Development Of A Practical Electric Light Bulb example essay topic
The train left Port Huron about 7: 00 in the morning and returned at 9: 00 or 9: 30 at night. The trip included a six-hour layover in Detroit, during which time he claims to have read 'the entire public library. ' He was an omnivorous reader and loved to experiment with chemicals and machinery. He constantly wanted to investigate how things worked and liked to see if he could make things better.
On the train he was allowed a table in an empty baggage car on which to work. He even brought a broken printing press, repaired it and taught himself to print. He may have produced the first newspaper printed on a moving train. Edison began noticing a loss of hearing around this time, which increased throughout his life. In 1862 he published a weekly, known as the Grand Trunk Herald, printing it in a freight car that also served as his laboratory. For saving the life of a station official's child, he was rewarded by being taught telegraphy.
While working as a telegraph operator, he made his first important invention, a telegraphic repeating instrument that enabled messages to be transmitted automatically over a second line without the presence of an operator. Edison next secured employment in Boston and devoted all his spare time there to research. He invented a vote recorder that, although possessing many merits, was not sufficiently practical to warrant its adoption. He also devised and partly completed a stock-quotation printer. Later, while employed by the Gold and Stock Telegraph Company of New York City he greatly improved their apparatus and service. By the sale of telegraphic appliances, Edison earned $40,000, and with this money he established his own laboratory in 1876.
Afterward he devised an automatic telegraph system that made possible a greater speed and range of transmission. Edison's crowning achievement in telegraphy was his invention of machines that made possible simultaneous transmission of several messages on one line and thus greatly increased the usefulness of existing telegraph lines. Important in the development of the telephone, which had recently been invented by the American physicist and inventor Alexander Graham Bell, was Edison's invention of the carbon telephone transmitter. In 1877 Edison announced his invention of a phonograph by which sound could be recorded mechanically on a tinfoil cylinder. Two years later he exhibited publicly his incandescent electric light bulb, his most important invention and the one requiring the most careful research and experimentation to perfect. This new light was a remarkable success; Edison promptly occupied himself with the improvement of the bulbs and of the dynamos for generating the necessary electric current.
In 1882 he developed and installed the world's first large central electric-power station, located in New York City. His use of direct current, however, later lost out to the alternating-current system developed by the American inventors Nikola Tesla and George Westinghouse. In 1887 Edison moved his laboratory from Menlo Park, New Jersey, to West Orange, New Jersey, where he constructed a large laboratory for experimentation and research. (His home and laboratory were established as the Edison National Historic Site in 1955). In 1888 he invented the kinetoscope, the first machine to produce motion pictures by a rapid succession of individual views. Among his later noteworthy inventions was the Edison storage battery (an alkaline, nickel-iron storage battery), the result of many thousands of experiments.
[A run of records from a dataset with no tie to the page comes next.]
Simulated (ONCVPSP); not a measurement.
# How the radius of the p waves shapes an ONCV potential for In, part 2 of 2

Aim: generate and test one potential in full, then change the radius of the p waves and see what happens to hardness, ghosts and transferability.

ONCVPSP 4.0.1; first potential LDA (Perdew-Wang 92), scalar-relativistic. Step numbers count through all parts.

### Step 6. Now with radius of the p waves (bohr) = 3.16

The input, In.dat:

The battery was extremely rugged and had a high electrical capacity per unit of weight. He also developed a phonograph in which the sound was impressed on a disk instead of a cylinder. This phonograph had a diamond needle and other improved features. By synchronizing his phonograph and kinetoscope, he produced, in 1913, the first talking moving pictures. His other discoveries include the electric pen, the mimeograph, the micro tasimeter (used for the detection of minute changes in temperature), and a wireless telegraphic method for communicating with moving trains. At the outbreak of World War I, Edison designed, built, and operated plants for the manufacture of benzene, carbolic acid, and aniline derivatives.
In 1915 he was appointed president of the U.S. Navy Consulting Board and in that capacity made many valuable discoveries. His later work consisted mainly of improving and perfecting previous inventions. Altogether, Edison patented more than 1000 inventions. He was a technologist rather than a scientist, adding little to original scientific knowledge.
In 1883, however, he did observe the flow of electrons from a heated filament-the so-called Edison effect-whose profound implications for modern electronics were not understood until several years later.